Allison Anders, director of Grace of My Heart, Mi Vida Loca, Gas, Food Lodging, and Border Radio, wrote the 2008 DVD liner notes. So yay, Rhino! I certainly never thought The Fabulous Stains would ever see a DVD release.
Maybe I should have expected it, though. Everything that used to be fringe seems to become mainstream. Perhaps the internet killed fringe as a concept. It certainly killed rarity as a concept. When you can have everything or see and hear everything, nothing is rare. On a platform where all clicks are equal, the fringe disappears, and we all flop about on an endless flat plane covered with everything humans have created. Or everything we’ve created in the past century or so. Soon enough, that will be our history: an ever-shrinking memory of things we saw once on the internet.
Oh yeah, the film. Let’s get to it, shall we? This article is on the internet, so it’s part of our history now, and you’re living in it in real-time. Fancy!
I’m not going to say much about the plot of the film because, to me, that isn’t what’s great about The Fabulous Stains. It’s the entirety of the thing that I love. The fact that someone managed to get it made, and you and I can watch it here in the 21st century. That’s a miracle to me.
In a nutshell, here’s the story: a Rastafarian named Lawnboy is driving the Looters and the Metal Corpses around the bleak Northeastern U.S. in his old tour bus, managing a tour of tiny dives. He sees the disaffected rust belt punk Corinne “Third Degree” Burns on a television news show, where she’s being interviewed after the death of her mother. When Corinne learns the Looters are in town, she tracks down Lawnboy and talks up her barely-existent band. He sees opportunity in her notoriety and offers The Fabulous Stains (who have never played a gig) a spot on the tour.

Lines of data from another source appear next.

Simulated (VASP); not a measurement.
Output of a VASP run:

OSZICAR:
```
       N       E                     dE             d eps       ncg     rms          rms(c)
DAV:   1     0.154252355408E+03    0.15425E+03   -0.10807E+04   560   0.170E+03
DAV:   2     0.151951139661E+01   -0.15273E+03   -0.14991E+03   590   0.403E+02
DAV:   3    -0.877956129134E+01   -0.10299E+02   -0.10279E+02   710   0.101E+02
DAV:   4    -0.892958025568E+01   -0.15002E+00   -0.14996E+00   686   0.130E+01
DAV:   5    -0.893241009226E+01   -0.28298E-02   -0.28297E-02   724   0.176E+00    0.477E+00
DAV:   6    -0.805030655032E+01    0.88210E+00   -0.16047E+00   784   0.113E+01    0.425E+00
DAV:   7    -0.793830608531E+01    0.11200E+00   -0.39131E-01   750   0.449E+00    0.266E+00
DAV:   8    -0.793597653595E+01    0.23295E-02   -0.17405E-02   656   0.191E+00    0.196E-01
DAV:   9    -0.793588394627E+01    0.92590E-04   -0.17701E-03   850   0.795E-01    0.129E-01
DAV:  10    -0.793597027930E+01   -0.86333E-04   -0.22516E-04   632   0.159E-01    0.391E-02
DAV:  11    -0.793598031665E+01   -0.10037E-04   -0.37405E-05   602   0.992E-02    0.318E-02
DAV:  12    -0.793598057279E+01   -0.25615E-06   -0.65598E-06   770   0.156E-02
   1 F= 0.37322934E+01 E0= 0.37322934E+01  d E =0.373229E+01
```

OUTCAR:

So the Stains get on the bus.
I know, it’s improbable. But I have never seen another film that so successfully puts the bleak, no-budget rock and roll tour life onto the screen or one that so deftly captures the “out with the old, in with the new” moment in time when punk threatened to make everything that came before it obsolete. They made the film in Vancouver and Pennsylvania, and a cold, wet, overcast mood permeates practically every frame. If it sounds dismal, it should. Most of life on low-budget tours is dismal. The Fabulous Stains nails that reality perfectly.
The heart and soul of the film is the statement that Corinne wants the Stains to make. This is where the film gets into spooky precognition of the Riot Grrrl wave of the punk scene, with its strong feminist message. Lines like, “I think every citizen should be given a guitar on her sixteenth birthday,” and “[Men] have such big plans for the future, but those plans don’t include us.”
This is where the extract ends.